Demean scores within each sector (and optionally country).

Parameters

scores : pd.Series Standardized factor scores. sector_labels : pd.Series Sector label per ticker. country_labels : pd.Series or None Country label per ticker for country neutralization.

Returns

pd.Series Sector-neutralized scores.

orthogonalize_factors(factor_scores, method='pca', min_variance_explained=0.95)

Project factor scores onto orthogonal principal components.

Eliminates multicollinearity among factor scores by projecting them into a lower-dimensional PCA space. Retains the minimum number of components that explain at least min_variance_explained of the total variance.

Parameters

factor_scores : pd.DataFrame Tickers × factors matrix of factor scores. method : str Projection method. Only "pca" is supported. min_variance_explained : float Minimum cumulative explained variance ratio for retained components. Must be in (0, 1].

Returns

pd.DataFrame Tickers × PCs matrix with columns named PC1, PC2, .... Rows with NaN in the input are filled with NaN in the output but otherwise preserve the original index.

Raises

ConfigurationError If method is not "pca". DataError If fewer than 2 factors or fewer than 2 non-NaN observations.

rank_normal_standardize(scores)

Rank-normal (inverse normal) standardization.

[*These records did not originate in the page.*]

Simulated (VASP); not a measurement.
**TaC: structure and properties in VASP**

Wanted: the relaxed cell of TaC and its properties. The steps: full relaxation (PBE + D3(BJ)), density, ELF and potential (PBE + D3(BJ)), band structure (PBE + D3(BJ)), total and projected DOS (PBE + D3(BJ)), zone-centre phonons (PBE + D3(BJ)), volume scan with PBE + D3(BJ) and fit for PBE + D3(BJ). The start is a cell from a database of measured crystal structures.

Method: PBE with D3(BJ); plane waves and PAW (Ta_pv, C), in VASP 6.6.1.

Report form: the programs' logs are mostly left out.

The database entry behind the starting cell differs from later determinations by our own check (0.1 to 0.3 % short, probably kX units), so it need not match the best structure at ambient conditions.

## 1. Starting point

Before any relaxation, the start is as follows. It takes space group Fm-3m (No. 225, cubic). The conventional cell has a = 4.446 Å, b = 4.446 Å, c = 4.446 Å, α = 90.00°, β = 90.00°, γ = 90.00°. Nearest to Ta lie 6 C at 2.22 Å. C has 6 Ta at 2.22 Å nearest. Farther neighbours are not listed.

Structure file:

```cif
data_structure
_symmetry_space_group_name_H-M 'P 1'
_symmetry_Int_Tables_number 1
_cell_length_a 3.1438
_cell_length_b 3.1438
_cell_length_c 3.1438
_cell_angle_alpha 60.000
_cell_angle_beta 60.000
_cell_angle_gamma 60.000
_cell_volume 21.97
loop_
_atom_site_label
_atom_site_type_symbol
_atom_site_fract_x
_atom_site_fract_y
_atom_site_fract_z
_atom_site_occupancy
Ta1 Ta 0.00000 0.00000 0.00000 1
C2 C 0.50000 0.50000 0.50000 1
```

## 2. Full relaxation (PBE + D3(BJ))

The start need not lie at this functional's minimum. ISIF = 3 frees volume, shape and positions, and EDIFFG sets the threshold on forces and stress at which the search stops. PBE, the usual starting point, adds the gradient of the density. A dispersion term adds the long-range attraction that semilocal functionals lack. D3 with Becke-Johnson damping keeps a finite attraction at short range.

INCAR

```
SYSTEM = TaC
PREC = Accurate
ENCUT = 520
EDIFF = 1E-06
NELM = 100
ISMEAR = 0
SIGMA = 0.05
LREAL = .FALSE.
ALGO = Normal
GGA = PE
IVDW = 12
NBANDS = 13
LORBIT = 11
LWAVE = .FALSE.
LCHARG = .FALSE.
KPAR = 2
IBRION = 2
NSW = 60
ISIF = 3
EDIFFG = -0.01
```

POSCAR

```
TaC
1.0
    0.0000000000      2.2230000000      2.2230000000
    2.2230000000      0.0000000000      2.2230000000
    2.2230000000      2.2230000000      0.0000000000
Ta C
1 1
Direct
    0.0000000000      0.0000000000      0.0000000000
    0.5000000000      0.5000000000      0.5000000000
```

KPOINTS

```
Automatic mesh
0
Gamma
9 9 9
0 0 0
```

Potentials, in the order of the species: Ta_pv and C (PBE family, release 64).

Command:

Uses Phi^-1((rank - 0.5) / N) to map ranks to a normal distribution, robust to heavy-tailed distributions.

Parameters

scores : pd.Series Factor scores (may contain NaN).

Returns

pd.Series Rank-normalized scores.

standardize_all_factors(raw_factors, config=None, sector_labels=None, country_labels=None)

Standardize all factors and compute coverage.

Parameters

raw_factors : pd.DataFrame Tickers x factors matrix of raw values. config : StandardizationConfig or None Standardization parameters. sector_labels : pd.Series or None Sector labels for neutralization. country_labels : pd.Series or None Country labels for neutralization.

Returns

tuple[pd.DataFrame, pd.DataFrame] (standardized_scores, coverage) where coverage is a boolean DataFrame indicating non-NaN values.

standardize_factor(raw_scores, config=None, sector_labels=None, country_labels=None)

Full standardization pipeline for a single factor.

Parameters

raw_scores : pd.Series Raw factor values. config : StandardizationConfig or None Standardization parameters. sector_labels : pd.Series or None Sector labels for neutralization. country_labels : pd.Series or None Country labels for neutralization.

Returns

pd.Series Standardized factor scores.

winsorize_cross_section(scores, lower_pct=0.01, upper_pct=0.99)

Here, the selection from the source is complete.